The River Medlock flood of 1872 culminating in coffins being washed from Philips Park Cemetery.
According to “Lancashire Pastimes,” Dennis Ball, 1987 and “The Story of Failsworth,” by the same author, 1975, the incident took place on 13th July 1886. I am sure that this should read 13th July 1872, unless two identical floods took place on identical dates but in different years. The Medlock did flood on Wakes Sunday 1886, washing away the footbridge at Daisy Nook, but the “coffin” incident happened in 1872, when it was recorded “The rainfall has not been equalled within the memory of the present generation. The gauges show (Sat) that 2.2ins of rain fell. The fall was almost as large as that of the previous 12 days which were often wet.”

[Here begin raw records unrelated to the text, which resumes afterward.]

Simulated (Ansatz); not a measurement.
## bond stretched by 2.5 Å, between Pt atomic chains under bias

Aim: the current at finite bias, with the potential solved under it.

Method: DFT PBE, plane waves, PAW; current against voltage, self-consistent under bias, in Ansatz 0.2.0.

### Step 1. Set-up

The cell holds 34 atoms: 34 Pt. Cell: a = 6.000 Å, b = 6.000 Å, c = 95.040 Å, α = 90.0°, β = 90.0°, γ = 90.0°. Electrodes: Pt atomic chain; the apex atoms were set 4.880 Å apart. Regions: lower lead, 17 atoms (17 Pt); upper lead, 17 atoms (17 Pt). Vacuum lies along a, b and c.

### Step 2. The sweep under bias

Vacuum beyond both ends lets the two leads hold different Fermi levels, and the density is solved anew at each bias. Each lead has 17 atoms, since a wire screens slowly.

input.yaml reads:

From The Manchester Historical Recorder 1872

“The most disastrous flood which has ever visited Manchester and neighbourhood occurred July 13.
Far different was the state of affairs along the course of the (River) Medlock, and it was on the banks of this river that the effects of the rainstorm was felt most disastrously. The water began to rise about 11 o’clock, but it was past 12 before it attained the di­mensions of an irresistible flood, and then it bore all before it.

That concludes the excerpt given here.